>  Spain   >  What to Do in Segovia?

The city of Segovia, located a few kilometers from Madrid, is well-known for its aqueduct. It is an ideal destination for a short expedition from the Spanish capital. The city, declared a UNESCO World Heritage Site in 1985, can be discovered in a day, although a weekend is ideal to get to know it well. So, what to do in Segovia?

Segovia in a nutshell

Segovia is primarily known for its aqueduct and its Alcazar, but the city has a very rich historical past, a witness to the different civilizations that have trod its soil.

Celts, Romans, Moors, Jews, and Christians have all left traces of their presence, and this is what makes the city so interesting, even for those ignorant of history like myself.

Segovia is the kind of city you don’t expect anything special from, but you leave knowing you’ll come back.


What to do in Segovia? Apart from its aqueduct, the city has a lot to offer for tourists.

1. The Aqueduct

Undoubtedly, the main attraction of the city of Segovia is its aqueduct, as evidenced by the hordes of tourists gathered at the foot of the famous monument.

If the aqueduct attracts so many people, it’s because it is one of the most important Roman remains in all of Spain, and even in the Roman world.

The Segovia Aqueduct measures 813 meters and reaches a height of 28 meters.

Its arches were built using large granite stones, stacked on top of each other without the use of any mortar.

The aqueduct was constructed with the purpose of bringing water from the Sierra de Guadarrama to the city.

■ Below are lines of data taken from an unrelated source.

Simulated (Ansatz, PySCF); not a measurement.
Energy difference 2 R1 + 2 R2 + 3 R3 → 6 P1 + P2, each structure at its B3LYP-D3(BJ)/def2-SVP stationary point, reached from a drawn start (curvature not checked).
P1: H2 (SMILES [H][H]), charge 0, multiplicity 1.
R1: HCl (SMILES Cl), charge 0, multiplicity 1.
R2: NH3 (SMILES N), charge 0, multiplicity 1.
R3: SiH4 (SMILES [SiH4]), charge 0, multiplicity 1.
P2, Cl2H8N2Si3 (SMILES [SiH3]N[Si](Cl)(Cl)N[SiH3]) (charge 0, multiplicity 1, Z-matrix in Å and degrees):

The Legend of the Segovia Aqueduct

A young maid worked in a house located on the hills of Segovia. Every day, she had to descend to the fountain to fill her jug before climbing back up the slope with the container full. One day on the way back, she said aloud, “I would give anything for the water to reach the city gate on its own so that I never have to make this journey again.” It was then that the devil appeared in the guise of a man and asked for her soul in exchange for fulfilling her wish. The girl added that she would only give it to him if he could grant her wish before the first rays of the sun. During the night, the devil and his assistants began to build the aqueduct, but when it came time to place the last stone, a ray of sunlight struck the devil’s face. He left the city, the young maid kept her soul, and the water was at the city gates.



2. The Alcazar

The Alcazar of Segovia is the other monument that attracts crowds.

This castle-palace was built as a fortress and later became the residence of King Alfonso VIII before becoming one of the favorite residences of the Kings of Castile.

Later, the monument served as a state prison and then became the headquarters of the Real Colegio de Artilleria (Royal Artillery School).

In short, the Alcazar has had several lives before being trodden by the footsteps of tourists from around the world.

Its fame also comes from its shape resembling the bow of a ship, which makes it truly unique. Some say it is one of the castles that inspired Walt Disney for the castles of Cinderella and Snow White.

Regardless, the Alcazar is worth visiting for its exterior as well as its interior, which houses some stunning rooms and provides insights into the history of Spain.





3. The cathedral

Construction of the Cathedral of Nuestra Señora de la Asunción and San Frutos began in 1525. It is of late Gothic style, featuring 18 chapels and magnificent ceilings.




4. The Wall

Walking along the battlements at sunset is a great way to end a day in Segovia.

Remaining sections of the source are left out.